If Judd Apatow Wrote a Horror Movie

“The 40 Year Old Psycho,” “Knocked Up by Satan” and “Funny Dead People” won’t be coming to a theater near you

Judd Apatow's next movie (still untitled) comes out on June 1, 2012, Universal announced on Wednesday — and Deal Central has heard (completely false, made up, not true) rumblings that the funnyman could be branching out into horror and/or sequelizing one of his earlier successes.

With Halloween just a few days away, outsiders are telling us that Apatow is considering the following three (phony, manufactured) possibilities:

The 40-Year-Old Psycho — Steve Carell stars as Andy Stitzer, a mild-mannered Toys 'R Us employee with a dark secret — he's a homicidal maniac, only, he's never had the guts to actually kill anyone. That changes when his crazy co-worker (maybe Shelley Malil, but probably not given his limited availability) gives him a crash course in murder. Carell sets his sights on a sweet, single mother (Leslie Mann) and her busty teenage daughter (Kat Dennings), but he begins to fall for the family and struggles with his impulse to kill.
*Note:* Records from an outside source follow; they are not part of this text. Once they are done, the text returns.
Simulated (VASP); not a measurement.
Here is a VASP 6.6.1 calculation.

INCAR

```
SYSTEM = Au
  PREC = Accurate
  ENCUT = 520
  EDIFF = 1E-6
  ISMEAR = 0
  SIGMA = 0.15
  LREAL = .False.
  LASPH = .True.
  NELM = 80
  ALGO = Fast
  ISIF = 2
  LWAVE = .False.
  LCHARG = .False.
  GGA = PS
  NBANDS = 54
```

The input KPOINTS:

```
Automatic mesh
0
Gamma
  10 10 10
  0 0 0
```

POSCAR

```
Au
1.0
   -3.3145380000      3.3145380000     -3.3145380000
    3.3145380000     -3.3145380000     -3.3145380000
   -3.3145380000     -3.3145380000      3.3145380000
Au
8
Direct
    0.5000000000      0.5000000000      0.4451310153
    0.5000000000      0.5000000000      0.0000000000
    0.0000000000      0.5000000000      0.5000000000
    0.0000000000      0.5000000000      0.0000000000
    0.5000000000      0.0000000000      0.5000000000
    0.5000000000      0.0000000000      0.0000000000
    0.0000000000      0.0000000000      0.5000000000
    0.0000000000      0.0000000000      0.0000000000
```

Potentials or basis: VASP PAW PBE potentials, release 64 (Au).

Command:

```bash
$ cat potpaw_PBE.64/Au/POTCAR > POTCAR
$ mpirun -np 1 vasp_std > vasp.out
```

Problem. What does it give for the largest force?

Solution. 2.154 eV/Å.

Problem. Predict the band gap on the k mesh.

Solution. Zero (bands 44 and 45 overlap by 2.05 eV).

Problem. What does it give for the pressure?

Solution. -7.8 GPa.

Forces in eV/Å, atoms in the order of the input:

When the leading lady finds out the truth about her new beau, she flees in fear with her daughter, but Andy manages to turn on the charm and lure them back to his creepy house (the last one on the left), which they quickly discover is filled with serial killer memorabilia and disturbing newspaper clippings.

The women make a desperate attempt to escape, but the daughter trips over a giant box of porn and Andy captures them. He ties them up in his basement where he decides to put on the silver roller skates he bought on eBay and ominously circle the damsels in distress while taunting them with bags of sand.

The movie ends with a gory sequence set to songs from the musical "Hair."

Knocked Up by Satan — Seth Rogen stars as Luc Ifer, a fun-loving Canadian slacker with supernatural abilities, including the power to seduce women who are much more attractive than him.

He has a drunken one-night stand with Alison (anyone but Katherine Heigl), a career-minded TMZ reporter who freaks out when she learns she's pregnant with Satan's spawn. Luc and Alison try to make the relationship work but she's freaked out by his horns and he's spooked by her boss, Harvey Levin, who is expected to cameo as himself.

As Luc grows more controlling (he insists on naming the child Damien), Alison decides to team up with her bitchy sister (Leslie Mann), her Asian doctor (Ken Jeong) and a pot-smoking priest with pink-eye (Paul Rudd) to battle the Devil and rid herself of the red-tailed curse growing inside of her.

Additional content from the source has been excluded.